Cape Town - The latest black economic empowerment (BEE) financing models may force a review of dividend policies for companies doing empowerment deals, said Dave Thayser, partner and director of corporate finance at Ernst & Young, last week.

Thayser said BEE financing structures that were heavily reliant on dividend flows created tension between the need for companies to re-invest in the business and the requirements of empowerment shareholders to access enough funds to meet their commitments to corporate financiers (creditors).

Thayser said dividend payments by companies had become an important component in financing empowerment transactions.

He said with the shift from the infamous special purpose vehicle model, which rode heavily on share-price performance, the emphasis had now fallen on the operational performance of the target company in the structuring of BEE deals.

Operational performance

The benefits of this model mean that performance and the return paid to BEE groups are less dependent on the vagaries of the stock market and are more linked to the operational performance of the company.

Anthony Marriner, joint head of corporate finance at AMB advisory services, agrees that the dividends from a company have become an important component in financing empowerment deals.

Marriner said to finance today's deals, recourse had to be sought from dividend flows.

Dividend yield is the annual rate of return of a company expressed as a percentage.

It is calculated by dividing the total dividend paid by a share over a year by the share price of a company.

More money to shareholders

Mature companies typically have high dividend yields because they tend to return more money to their shareholders. Growing companies tend to have lower dividend yields because they re-invest in the business.

Marriner said the new financing structures do not envisage a substantial increase in dividend yield, but rather an undertaking to maintain the current dividend policy.

He said that although the dividends attract secondary tax on companies (STC), shareholders do want to receive an income from their equity holdings.

STC is a tax on dividends declared by a company that was introduced to encourage companies to retain income for re-investment.

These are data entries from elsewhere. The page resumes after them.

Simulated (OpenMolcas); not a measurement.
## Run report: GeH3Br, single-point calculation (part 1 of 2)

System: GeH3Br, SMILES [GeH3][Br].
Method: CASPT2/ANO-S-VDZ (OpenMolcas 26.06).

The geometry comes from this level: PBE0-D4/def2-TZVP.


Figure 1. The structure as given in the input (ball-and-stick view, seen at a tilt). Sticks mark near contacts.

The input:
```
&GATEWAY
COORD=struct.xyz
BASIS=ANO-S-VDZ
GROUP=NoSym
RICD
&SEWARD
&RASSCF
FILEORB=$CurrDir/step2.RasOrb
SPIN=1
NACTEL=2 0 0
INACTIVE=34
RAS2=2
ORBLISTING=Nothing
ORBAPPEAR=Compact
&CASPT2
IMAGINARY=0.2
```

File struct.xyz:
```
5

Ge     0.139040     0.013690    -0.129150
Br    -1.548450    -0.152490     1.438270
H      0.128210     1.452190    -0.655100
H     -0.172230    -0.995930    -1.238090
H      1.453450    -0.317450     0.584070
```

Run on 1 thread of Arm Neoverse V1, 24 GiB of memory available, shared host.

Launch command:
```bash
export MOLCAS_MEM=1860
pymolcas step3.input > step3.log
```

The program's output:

The current STC rate is 12,5% and the tax is borne by shareholders and paid by the company.

New class of shares

Marriner said the alternative funding method, which was recently used in the Imperial BEE transaction, is to issue a new class of shares which receive a fixed dividend yield that is distributed before any payment is made to ordinary shareholders.

A survey showed that BEE deal-making continued to increase last year, with the number of transactions rising 29% to 244 from 189 the year before.

The value of BEE deals increased from R42,2bn in 2003 to R52,9bn last year.